Two years ago, the city of Anaheim appeared to risk losing its baseball team to protect the future of a football team that did not exist. Today, as the baseball team prepares for the grand opening of its renovated ballpark, the city quietly has eliminated a football stadium from its blueprints.
During the 1996 negotiations between Disney and the city, Anaheim officials fought fiercely for the right to build a football stadium adjacent to Anaheim Stadium, now Edison Field. The agreement between Disney and the city, without which the company would not have purchased the Angels, guarantees Disney $2 million per year from non-sporting events in both stadiums should the city build a football stadium.

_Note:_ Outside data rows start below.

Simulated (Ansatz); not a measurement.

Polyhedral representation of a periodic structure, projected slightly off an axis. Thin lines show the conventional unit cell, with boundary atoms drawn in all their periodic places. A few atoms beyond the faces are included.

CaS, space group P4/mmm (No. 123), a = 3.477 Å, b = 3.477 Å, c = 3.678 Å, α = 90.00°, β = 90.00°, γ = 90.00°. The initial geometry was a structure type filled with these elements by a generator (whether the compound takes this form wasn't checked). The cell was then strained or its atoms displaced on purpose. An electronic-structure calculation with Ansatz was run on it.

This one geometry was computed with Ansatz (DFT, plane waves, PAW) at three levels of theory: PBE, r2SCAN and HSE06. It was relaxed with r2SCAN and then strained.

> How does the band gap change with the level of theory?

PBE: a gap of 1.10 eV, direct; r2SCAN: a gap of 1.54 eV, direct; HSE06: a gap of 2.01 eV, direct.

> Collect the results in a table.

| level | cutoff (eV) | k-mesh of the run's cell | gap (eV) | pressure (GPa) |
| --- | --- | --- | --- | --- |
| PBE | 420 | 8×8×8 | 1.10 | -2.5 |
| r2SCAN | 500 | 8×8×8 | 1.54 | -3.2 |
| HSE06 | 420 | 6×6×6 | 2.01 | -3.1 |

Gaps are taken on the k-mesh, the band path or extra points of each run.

When Disney suspended negotiations, the city faced the prospect of the Angels skipping town after playing out the final six years of their Anaheim Stadium lease. Even without an NFL team, city officials insisted they would not abandon plans to include a football stadium within the Sportstown development area in the Anaheim Stadium parking lot.
The city ultimately yielded to Disney's demand to shrink the Sportstown site to 40 acres, but a football stadium remained prominent among development options. However, City Manager James Ruth said the latest Sportstown proposal, expected to be presented to the city council in coming weeks, allows a private company to develop the entire site without a football stadium.
"Forest City [the company] is saying they can develop all 40 acres," Ruth said.
With the NFL focusing on Los Angeles for its eventual return to Southern California, Ruth conceded football in Anaheim is a dead issue at the moment. Should an NFL opportunity arise, Ruth said the city has identified a 20-acre site for a possible stadium, close to Sportstown and Edison Field.
"We have a potential site that we do not own or control at this time," Ruth said. "We would work with adjoining property owners, and the county is part of that, to set that land aside for a future NFL stadium if we can get a commitment."